Stress Optional

For 11th and 12th graders across America, college applications bring a variety of new stresses: writing essays, maintaining or raising their GPAs, and the infamous standardized testing.

There are two types of students in the world: those who are naturally good at taking tests and those who aren’t. Yet each individual student has different strengths, weaknesses, and gifts. Some students can read extremely fast. Some students can retain large amounts of information. Some students can write so eloquently that readers have to fight back tears while reading their moving words. But the one type of student who has the upper hand when it comes to a test that determines your future is envied across America: the multiple choice wiz.

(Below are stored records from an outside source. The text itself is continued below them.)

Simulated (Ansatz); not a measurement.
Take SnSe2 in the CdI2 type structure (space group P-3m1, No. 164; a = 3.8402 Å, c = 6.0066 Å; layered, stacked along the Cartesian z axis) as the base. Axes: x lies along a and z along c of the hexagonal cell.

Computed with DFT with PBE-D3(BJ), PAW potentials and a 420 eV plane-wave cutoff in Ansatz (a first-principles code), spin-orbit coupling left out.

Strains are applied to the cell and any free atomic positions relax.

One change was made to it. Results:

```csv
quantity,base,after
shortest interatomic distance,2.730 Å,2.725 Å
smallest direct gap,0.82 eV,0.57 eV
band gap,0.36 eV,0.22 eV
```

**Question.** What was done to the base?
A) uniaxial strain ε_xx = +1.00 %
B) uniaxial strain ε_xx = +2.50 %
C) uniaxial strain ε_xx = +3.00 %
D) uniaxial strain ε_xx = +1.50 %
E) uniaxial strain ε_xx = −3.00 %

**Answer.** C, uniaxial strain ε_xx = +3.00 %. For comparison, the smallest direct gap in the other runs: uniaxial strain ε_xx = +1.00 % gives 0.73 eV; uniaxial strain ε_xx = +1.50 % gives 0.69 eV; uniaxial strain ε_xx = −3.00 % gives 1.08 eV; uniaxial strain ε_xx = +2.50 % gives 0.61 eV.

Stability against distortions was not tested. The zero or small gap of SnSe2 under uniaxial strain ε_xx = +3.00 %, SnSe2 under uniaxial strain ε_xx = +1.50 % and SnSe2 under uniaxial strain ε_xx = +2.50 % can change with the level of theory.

For a select number of people, multiple choice just clicks. These are the good guessers, the low stress level test takers, the calm, and the intuitive. When it comes time for these people to take the SAT or ACT, they don’t lose a minute of sleep or a drop of sweat. As they receive their 2200s or their 32s, they are pleased and move on to the college application process with smiles across their faces.

But there are others. There is a huge population of teens who don’t have this breezy experience. These people spend thousands of dollars on SAT tutors and ACT prep classes to receive a 1700. A 1700 that may mean nothing more than a letter of denial from Penn State.

The average student at Penn State Main Campus with no summer session has a 1760 SAT and a 3.6 GPA. The University of Pittsburgh average student has a 1900 and a 4.0 GPA. The average student at Bloomsburg University has a 1330 and a 2.5 GPA. When looking at statistics such as these, students start referring to themselves, and their worth as learners, as a number.

These numbers begin to control everything. “Well I got a 1710 so should I even apply to Penn State?” “I broke 2000 but just barely, do I apply to Notre Dame?”

There are devoted students, who struggle with multiple choice and standardized tests, who are frustrated by college applications. They wished they could just have a conversation with the admissions counselor and tell that person everything about them, their accomplishments, how hard they worked to score a below average SAT score…because they did.  

While these struggling scholars didn’t exactly get their wish, they now have something very close to it. Certain colleges and universities across America have begun to offer test optional applications. Students don’t get an interview and time to persuade, but they do get an essay and a focus on extracurricular activities and community service.

Ever heard of Temple, Wake Forest, Hofstra, Bryn Mawr, or Fairfield? These are five well-known schools that give students the opportunity to complete writing supplements instead of sending in standardized test scores.

One of the questions on the writing supplement is very simple: Why did you choose to complete a test-optional application? This is our chance. These are the students who were after school every single day volunteering, singing, playing football, working, getting the chance to say all they accomplished in high school besides that four-hour standardized test in a random, musty classroom, 45 minutes away from their homes.

Although many parts of life aren’t fair, test-optional college applications are one of the fairest choices a university can make. Students across America are more than just numbers; they’re actual human beings. They’re not a 1710 or a 23. They’re students who mean more than getting an exceptional or embarrassing SAT score during their four years of high school. They’re the athletes, the singers, the volunteers, the workers, the writers, the perfectionists. They must be that instead of discouraged and rejected. The up and coming college application is a gift to the well-rounded. It is a chance for students who don’t have an upper hand at multiple choice to shine and feel like they’re worth more than a four or two-digit number.